I proved to myself time and time again that I could neither control nor moderate my alcohol intake, even when threatening myself with long term enforced sobriety as a consequence should I breakthrough latest rules. .
Eventually I admitted I had to stop drinking completely and acknowledge that failure was not an option.
The early days were far from easy but what a transformation. As the fog and fuzz lifted my brain sprang into life. Thoughts and feelings poured out, making up for lost time, and I spent time scribbling them down in various notebooks and eventually a blog. Writing served both as an outlet for this undamped emotion and as a reminder to me of how bad it had been, how far I’d come.
I wrote my list of shame too, which detailed various drunken events I remained mortified by. Some I could hardly bear to write down, as writing made it undoubtedly real and impossible to ignore.
My day now continued past 5pm and I had many more free hours which saw my productivity soar. I cooked, baked, chatted and drove without resentment. I had nights out without a price to pay the next day. Life was exciting, suddenly full of real possibilities as opposed to vague drunken ideals.
I was told I ‘could write a book’ and ‘should write a book’, I never doubted my ability, time or commitment to doing so. I just did it and published SOBER IS THE NEW BLACK in January 2014. I received so much feedback where many said they identified with every word I had written, stating that my story was their story too, I began a blog by the same name.
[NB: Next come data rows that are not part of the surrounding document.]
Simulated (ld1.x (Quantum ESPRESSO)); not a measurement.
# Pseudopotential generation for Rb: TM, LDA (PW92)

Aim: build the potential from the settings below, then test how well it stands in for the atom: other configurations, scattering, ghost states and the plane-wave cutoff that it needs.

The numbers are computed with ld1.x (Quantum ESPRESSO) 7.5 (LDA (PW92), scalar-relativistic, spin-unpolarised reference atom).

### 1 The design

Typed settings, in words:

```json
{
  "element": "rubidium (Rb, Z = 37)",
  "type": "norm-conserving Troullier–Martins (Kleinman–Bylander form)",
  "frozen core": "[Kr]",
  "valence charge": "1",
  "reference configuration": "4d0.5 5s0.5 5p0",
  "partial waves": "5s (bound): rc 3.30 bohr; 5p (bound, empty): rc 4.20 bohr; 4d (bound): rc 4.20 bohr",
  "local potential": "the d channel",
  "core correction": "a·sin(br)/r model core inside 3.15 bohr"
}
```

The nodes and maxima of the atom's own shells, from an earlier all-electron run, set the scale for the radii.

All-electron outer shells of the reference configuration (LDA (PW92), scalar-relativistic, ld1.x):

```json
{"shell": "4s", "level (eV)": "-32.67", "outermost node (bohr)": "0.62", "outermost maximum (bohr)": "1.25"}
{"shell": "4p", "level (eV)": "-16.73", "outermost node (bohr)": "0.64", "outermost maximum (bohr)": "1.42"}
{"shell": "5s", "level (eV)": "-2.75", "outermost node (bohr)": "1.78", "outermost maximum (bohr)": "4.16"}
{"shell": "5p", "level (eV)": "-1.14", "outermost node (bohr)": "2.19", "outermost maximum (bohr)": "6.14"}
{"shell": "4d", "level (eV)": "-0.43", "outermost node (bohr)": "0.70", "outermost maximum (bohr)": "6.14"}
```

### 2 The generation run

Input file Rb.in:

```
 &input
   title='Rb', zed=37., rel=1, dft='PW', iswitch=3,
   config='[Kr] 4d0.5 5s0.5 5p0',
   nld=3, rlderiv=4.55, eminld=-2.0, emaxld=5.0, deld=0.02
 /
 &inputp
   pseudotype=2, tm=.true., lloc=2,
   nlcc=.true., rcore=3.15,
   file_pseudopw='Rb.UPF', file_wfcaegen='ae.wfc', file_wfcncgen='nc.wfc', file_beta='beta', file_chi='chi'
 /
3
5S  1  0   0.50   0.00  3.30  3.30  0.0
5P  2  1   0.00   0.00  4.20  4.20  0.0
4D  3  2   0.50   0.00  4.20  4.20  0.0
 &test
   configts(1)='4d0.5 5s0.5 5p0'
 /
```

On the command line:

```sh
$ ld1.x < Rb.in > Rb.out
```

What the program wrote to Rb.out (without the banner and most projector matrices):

My blog has built a following and allowed my to give and receive support and communication with the sober world on a global basis. I’ve published two further books based on the questions I most commonly asked: ‘How to Party Sober’ and ‘How to tell Them you Don’t Drink’.
I was told sobriety came with a full money back guarantee: if you didn’t like it, your old life would still be there, waiting for you faithfully. Luckily, I took the leap of faith, believing others when they said life could be good without alcohol.
Of course they were right and I have never once regretted not drinking. Have you ?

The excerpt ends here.